On May 25, 2010, at 1:00 PM, Marc MERLIN wrote:
> On Fri, May 21, 2010 at 07:52:23PM -0700, Marc MERLIN wrote:
>> On Fri, May 21, 2010 at 08:38:23PM -0400, Jeff Johnson wrote:
>>>> So running most rpm versions from this century :) creates
>>>> /var/lib/rpm/__db.00? when accessing the rpm dbs.
>>>> My understanding is that they are a temporary index created by the DB
>>>> libraries and I know they get recreated as needed.
>>> Nope. There are (at least) 3 RPM user visible uses of __db* files, none of them
>>> "temporary" or "index":
>>> 1) a version stamp
>>> 2) names of locks (and with thread_count, "stale lock" registration
>>> for clean-up after exceptional conditions like reboot and segfault
>>> and programmer error). Note "names", not the locks themselves.
>>> 3) data caching
> Ok, I'm working on this some more because this _db* files really need to die
> for us.
rm -f /var/lib/rpm/__db*
No fuss, no muss.
> As you know
> 1) older rpms (much older) ran fine without having to create them for any
> rpm operation.
> 2) rpm -q as root creates them but rpm -q as a user doesn't.
> My questions:
> 1) it is the db library that is creating them, right?
Yes. The __db* files are how interprocess locks are shared
in Berkeley DB. Its known as a DBENV.
> 2) can't it be told to stop making when it's called?

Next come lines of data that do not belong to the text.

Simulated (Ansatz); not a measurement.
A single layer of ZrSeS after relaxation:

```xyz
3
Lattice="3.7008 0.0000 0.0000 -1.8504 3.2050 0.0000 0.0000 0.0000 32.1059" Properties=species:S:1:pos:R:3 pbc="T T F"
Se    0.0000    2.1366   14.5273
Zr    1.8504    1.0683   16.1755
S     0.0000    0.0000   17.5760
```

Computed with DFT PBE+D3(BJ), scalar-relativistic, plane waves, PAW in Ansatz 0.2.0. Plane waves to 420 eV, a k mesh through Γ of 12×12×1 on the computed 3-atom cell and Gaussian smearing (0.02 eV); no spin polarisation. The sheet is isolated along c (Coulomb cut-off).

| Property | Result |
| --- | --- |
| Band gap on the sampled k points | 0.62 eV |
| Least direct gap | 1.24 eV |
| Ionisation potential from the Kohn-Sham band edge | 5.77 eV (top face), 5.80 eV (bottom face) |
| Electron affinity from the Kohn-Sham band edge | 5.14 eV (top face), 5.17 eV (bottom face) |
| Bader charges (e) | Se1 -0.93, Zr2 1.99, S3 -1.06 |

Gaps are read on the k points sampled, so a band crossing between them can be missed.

You're barking the wrong tree. Databases (with concurrent access) need locks,
the locks are shared in an environment, and the environment is carried
in __db* files in the Berkeley DB implementation.
> 3) rpm -q as a user doesn't create the lock/cache files and needlessly
> creates them when it's root. Can't rpm be told not to make them at
> all for at least read only operations?
Yep. That doesn't mean correct, only that non-root risks segfaulting
if a database is changing while the non-root query is running.